Formerly titled Wichita, Knight and Day stars Tom Cruise as a secret agent who befriends a woman (Cameron Diaz) on an airplane before deciding to kill everyone on board – save for his new blonde friend. Back on the ground, Cruise pulls her into some sort of dangerous cat and mouse game that doesn't make itself explicitly clear in the trailer. Frankly, none of the actual story is reported to us here. Instead, we're force fed a manic Tom Cruise killing lots and lots of people. If summer coed action comedies are your bag (along the lines of something like Mr. & Mrs. Smith), then Knight and Day is probably your bag.

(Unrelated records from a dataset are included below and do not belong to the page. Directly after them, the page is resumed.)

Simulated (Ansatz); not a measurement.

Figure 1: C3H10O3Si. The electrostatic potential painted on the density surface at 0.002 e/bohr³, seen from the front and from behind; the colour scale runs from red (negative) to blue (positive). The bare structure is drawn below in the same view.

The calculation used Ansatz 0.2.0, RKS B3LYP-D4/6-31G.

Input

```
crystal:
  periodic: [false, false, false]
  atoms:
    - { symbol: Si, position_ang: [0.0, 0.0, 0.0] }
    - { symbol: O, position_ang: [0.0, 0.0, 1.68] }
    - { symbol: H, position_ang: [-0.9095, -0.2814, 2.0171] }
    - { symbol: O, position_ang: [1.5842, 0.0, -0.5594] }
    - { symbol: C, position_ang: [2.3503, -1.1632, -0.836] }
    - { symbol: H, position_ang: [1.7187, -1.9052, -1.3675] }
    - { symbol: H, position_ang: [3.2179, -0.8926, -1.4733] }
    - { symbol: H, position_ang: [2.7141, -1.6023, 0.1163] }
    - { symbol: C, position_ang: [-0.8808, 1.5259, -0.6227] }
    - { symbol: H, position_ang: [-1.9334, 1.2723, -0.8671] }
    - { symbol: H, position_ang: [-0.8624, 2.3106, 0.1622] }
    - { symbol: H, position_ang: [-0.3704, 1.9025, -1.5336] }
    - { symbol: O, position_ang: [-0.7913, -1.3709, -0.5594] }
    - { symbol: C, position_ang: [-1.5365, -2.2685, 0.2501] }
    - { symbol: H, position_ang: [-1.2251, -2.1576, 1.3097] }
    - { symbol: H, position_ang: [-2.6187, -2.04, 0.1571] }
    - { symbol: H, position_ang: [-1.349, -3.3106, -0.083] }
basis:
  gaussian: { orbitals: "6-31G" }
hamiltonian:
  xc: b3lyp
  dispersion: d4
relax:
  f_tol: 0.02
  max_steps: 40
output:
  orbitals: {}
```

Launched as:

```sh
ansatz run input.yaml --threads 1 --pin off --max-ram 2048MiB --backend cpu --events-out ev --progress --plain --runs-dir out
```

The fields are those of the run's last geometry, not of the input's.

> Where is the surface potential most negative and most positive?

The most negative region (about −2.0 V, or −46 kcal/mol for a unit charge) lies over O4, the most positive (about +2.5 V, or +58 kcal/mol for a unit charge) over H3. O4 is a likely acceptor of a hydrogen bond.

We haven't seen Tom Cruise in an action film since his Collateral/War of the Worlds/Mission Impossible III years of 2004-06, and you have to go back even further to reach the last time he and Cameron Diaz collaborated on a movie set (Vanilla Sky). But, even though Knight and Day's casting choices are refreshing, I can't say the same about what we're actually getting here. It looks fun, but we've seen projects that were even more so. It's got action, but again, by no means are its sequences extraordinary. An average C grade feels appropriate.

Grade: C

Furry Vengeance – Opens April 2, 2010

Which do you want first: The bad news or the really bad news? Proving that Hollywood will green light just about anything – by this point, I'd be more apt to see another mall cop comedy – Furry Vengeance (heck of a title!) stars Brendan Fraser as a young real estate developer who faces off against certain forces of nature (in the form of cutesy little animals, like raccoons) when his new housing development plan pushes a little too far into parts of the wilderness that the animals like to call home.
Honestly, you watch the two-minute preview and swear it's an early April Fool's Day prank. No, Furry Vengeance is in fact a very real movie project from Summit Entertainment. Good to see the studio putting its Twilight money to good use.